DAVID GREENE, host:

It was this month 45 years ago when track star Jim Ryan became the first high school runner to break the four-minute mile. Two more high schoolers cracked the barrier in the next few years, and so it looked like this would become increasingly common. Instead, it's become exceedingly rare. But high school runners have not stopped chasing that elusive goal, and NPR's Tom Goldman has a look at some who are flirting with that four-minute mark.

TOM GOLDMAN: A couple of Saturdays ago on a cool, drizzly evening in Portland, Oregon, the Portland Track Festival was almost over and the focus was on two big events, 1,800 miles apart. As 10 high school boys in Portland warmed up for the mile, the premiere event of the festival, a similar race had just ended in Illinois.

Unidentified Man: The Midwest Distance Gala out in the Chicago was won by Andrew Springer with a 4:02.70. We have a feel tonight that we feel that under these conditions, could put that to the test.

(Soundbite of gun firing, cheers)

Unidentified Man: They're off.

GOLDMAN: Knowing they have the last shot of the day at sub-four minutes, the boys in Portland burst off the starting line with firm numbers in their heads, four laps, 60 seconds or better each time around. At the halfway mark, it was a fast pace, but not sub-four fast. The time needed to be two minutes or less.

Unidentified Man: 2:04, 2:05 for 880.

GOLDMAN: Race leader Mac Fleet - not a bad name for a runner - knew he had to pick up the pace. As opposed to a normal event, the clock was more important to Fleet than the guys breathing down his neck.

Mr. MAC FLEET (Runner): All of our big athletes here, we kind of have to put our egos aside and, you know, we really have to go after the times and not race.

Mr. CRAIG RICE (Portland Track Festival Director): The guys are swinging for the fences today.

GOLDMAN: Portland Track Festival director Craig Rice.

Mr. RICE: It's better to go for sub-four and blow up and run something you'd be unhappy with in a competitive race. It really is a rite of passage for the top milers that you have to take a shot.

(Soundbite of cheering)

Unidentified Man: This last lap is going to be a burner. It's going to be a burner.

(Soundbite of cheering)

Mr. RICE: Early every track season, somebody runs a fast time, gets under 4:10, or, you know, something like that. And then people start to wonder: Is it going to happen this time? Is this the guy that can do it?
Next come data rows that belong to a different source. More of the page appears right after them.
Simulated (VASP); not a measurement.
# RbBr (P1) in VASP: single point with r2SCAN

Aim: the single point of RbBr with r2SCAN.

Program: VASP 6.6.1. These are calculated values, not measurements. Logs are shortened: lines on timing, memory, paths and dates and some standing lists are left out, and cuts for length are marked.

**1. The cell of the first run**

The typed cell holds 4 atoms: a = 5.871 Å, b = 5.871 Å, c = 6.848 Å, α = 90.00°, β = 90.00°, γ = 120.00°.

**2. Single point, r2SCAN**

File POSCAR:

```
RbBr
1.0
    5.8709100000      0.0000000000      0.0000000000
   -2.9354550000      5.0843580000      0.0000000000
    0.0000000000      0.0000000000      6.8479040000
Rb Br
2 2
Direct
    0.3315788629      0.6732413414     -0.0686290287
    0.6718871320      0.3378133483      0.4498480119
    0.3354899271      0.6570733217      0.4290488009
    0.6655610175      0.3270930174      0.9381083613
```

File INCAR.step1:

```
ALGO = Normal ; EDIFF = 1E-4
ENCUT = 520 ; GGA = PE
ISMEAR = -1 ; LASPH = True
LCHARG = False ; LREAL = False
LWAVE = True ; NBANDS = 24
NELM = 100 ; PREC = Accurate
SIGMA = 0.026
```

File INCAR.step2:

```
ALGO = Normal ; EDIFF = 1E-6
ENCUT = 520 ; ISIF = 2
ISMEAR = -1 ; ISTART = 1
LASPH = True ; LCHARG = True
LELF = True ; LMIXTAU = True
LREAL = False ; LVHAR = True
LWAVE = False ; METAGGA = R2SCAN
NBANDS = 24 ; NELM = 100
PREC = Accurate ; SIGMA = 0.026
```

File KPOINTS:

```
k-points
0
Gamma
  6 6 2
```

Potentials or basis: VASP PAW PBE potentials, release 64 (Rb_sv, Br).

GOLDMAN: The answer, says Craig Rice, usually is no. After Jim Ryan broke four minutes in 1964, he and two others ran sub-four miles the next three years. Then nothing until 2001, when Alan Webb set a new high school mile record. Why the long droughts? Theories abound. The change to the metric system in track and field in the 1970s meant fewer mile races. Less intense track training by kids in the 1980s and '90s might have had an effect. Whatever the reasons, a barrier that's regularly broken at older ages remains a barrier for high schoolers.

(Soundbite of cheering)

Unidentified Man: Bring it home.

(Soundbite of cheering)

Unidentified Man: Officially 4:02.90 - fantastic run.

GOLDMAN: In Portland, it was another close-but-no-cigars night at the track. Winner Mac Fleet was happy with a new personal record of 4:02.90 and not really disappointed that he couldn't shave three more seconds off his time.

Mr. FLEET: You can't be, because it's such a prestigious mark. No one is ever favored to break four minutes and - especially in high school. And, you know, there's a reason only four people have ever done it.

GOLDMAN: Next year, Fleet will join the University of Oregon's storied track team, where he seems destine to break four minutes as a college student.

Tom Goldman, NPR News, Portland.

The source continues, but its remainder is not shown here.